Shostakovich’s Fifth Symphony, this concert’s closer, has been for years the subject of swirling controversy over its supposed secret anti-totalitarian subtext. Since the Munich Philharmonic’s music director, Valery Gergiev, is not only Russian but an avowed supporter of Vladimir Putin, this question of how he would approach this piece took on added interest. Would it be the hymn to Soviet life that apparently satisfied Stalin, or a story of clandestine indomitability under repression, or something else entirely?

Valery Gergiev conducts the Munich Philharmonic Orchestra © Chris Lee
Valery Gergiev conducts the Munich Philharmonic Orchestra
© Chris Lee

The Munich Philharmonic has a rich, dark sound, due no doubt at least in part to Gergiev’s choice of seating for the strings: cellos face the audience in the center of the orchestra, while the second violins, seated stage left across from the first violins, have their soundboards facing away from the audience. But some of it has to have been cultivated in his tenure with the group; I have rarely heard bassoons so present in an orchestra, for instance, and instruments like trumpet, xylophone and piccolo, which can often dominate when they are present, were integrated into the texture.

This approach did not favor Jörg Widmann’s 2008 concert overture Con brio. It features air sounds and vocal noises along with stabs, crescendos and fanfares; short Beethovenesque figures for the brass appear and disappear. It was an energetic reading of an enjoyable piece. But some of the textures were murky, and the brass figures seemed dull. If it had been a recording, I would have looked to see if the treble control were turned down.

Brahms' Violin Concerto fared better. Leonidas Kavakos exuded an unshowy confidence, making the solo part’s notorious difficulties seem easy rather than overly dramatic. Both he and Gergiev seemed content to let the music speak for itself. The balance between soloist and orchestra was exquisite; while the overall darkness of the ensemble’s sound continued here, it was not muddy, and the brass sound was much more focused. Kavakos’ rendition of the Joachim cadenza was a high point, perfectly shaped around the silences between phrases. The orchestra’s oboe and horn soloists gave individual life to their prominent lines in the second movement. The attacca onset of the third movement seemed to take some of the orchestra off guard; there were minor ensemble problems in the beginning measures. These were soon overtaken by an engaging boisterousness and the first sparkling brilliance of the evening from the orchestra. (Kavakos’ encore, “The Beggar” from Enescu’s Impressions of Childhood, was delightfully quirky.)

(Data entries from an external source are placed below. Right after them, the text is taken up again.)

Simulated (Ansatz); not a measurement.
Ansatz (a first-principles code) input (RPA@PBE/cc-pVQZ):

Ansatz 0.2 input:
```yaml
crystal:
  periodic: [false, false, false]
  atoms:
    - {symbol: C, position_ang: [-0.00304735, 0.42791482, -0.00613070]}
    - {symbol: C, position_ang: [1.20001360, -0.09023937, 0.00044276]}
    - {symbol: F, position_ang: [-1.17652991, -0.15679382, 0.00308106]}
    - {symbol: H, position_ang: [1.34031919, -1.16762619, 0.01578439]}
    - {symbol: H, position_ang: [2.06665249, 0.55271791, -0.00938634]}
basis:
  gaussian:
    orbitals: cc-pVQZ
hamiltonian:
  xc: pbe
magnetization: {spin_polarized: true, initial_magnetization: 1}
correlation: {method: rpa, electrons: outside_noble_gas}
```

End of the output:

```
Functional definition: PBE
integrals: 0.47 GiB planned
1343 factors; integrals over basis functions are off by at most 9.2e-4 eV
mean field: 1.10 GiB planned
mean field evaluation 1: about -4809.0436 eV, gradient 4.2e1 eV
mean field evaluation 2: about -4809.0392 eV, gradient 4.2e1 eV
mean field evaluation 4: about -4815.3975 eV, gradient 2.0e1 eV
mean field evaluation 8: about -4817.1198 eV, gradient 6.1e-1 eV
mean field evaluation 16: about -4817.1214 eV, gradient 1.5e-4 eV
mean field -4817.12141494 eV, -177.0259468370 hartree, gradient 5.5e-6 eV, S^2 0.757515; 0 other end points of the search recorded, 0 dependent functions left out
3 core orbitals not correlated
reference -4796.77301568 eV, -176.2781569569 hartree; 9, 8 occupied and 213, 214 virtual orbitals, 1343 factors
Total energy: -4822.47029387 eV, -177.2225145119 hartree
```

And then after intermission came the Shostakovich, which Gergiev conducted from memory. For me, at least, concerns about the symphony’s political subtext were quickly forgotten in favor of delight at the music-making. With the addition of the required woodwinds, brass, and auxiliary instruments, the orchestra’s rich low end was finally matched by equally rich highs. Textures were absolutely clear. So were the music’s structures and moods.

Tempos were brisk throughout, emphasizing a narrative momentum. The accelerando in the first movement culminated in a galvanizing near-hysteria. The Scherzo featured two of my favorite moments of the evening: an entrance for the tuba and trombones that had the punch of an electric bass, and an unusually elongated ritardando before the final phrase. Even the Largo seemed questing, evoking a crucial rainy-day soul-searching rather than a profound contemplation, and moving toward the climactic anguish with a grim inevitability.

The finale is where most of the political freight lands for those wanting to read politics into this symphony. Tentative forays into major keys fade back into minor, before finally ending with a triumphant D major passage, with celebratory winds accompanied by endlessly repeating notes in the strings. Is this a forced celebration? Is it real? Is it earned?

To me, that final passage read not as forced but as deliberate, as a choice being made, and the whole symphony in this performance felt like a personal journey, very much in the mode of Beethoven’s symphonies. Whether that has anything to do with Gergiev’s own interpretation, of course, I have no idea. Therein lies the tragedy and silliness of both Soviet censorship of Shostakovich’s music and the modern debates about its true meaning: each listener makes their own sense of any piece of music. Gergiev and the Munich Philharmonic did a phenomenal job performing this piece in a way that spoke to me.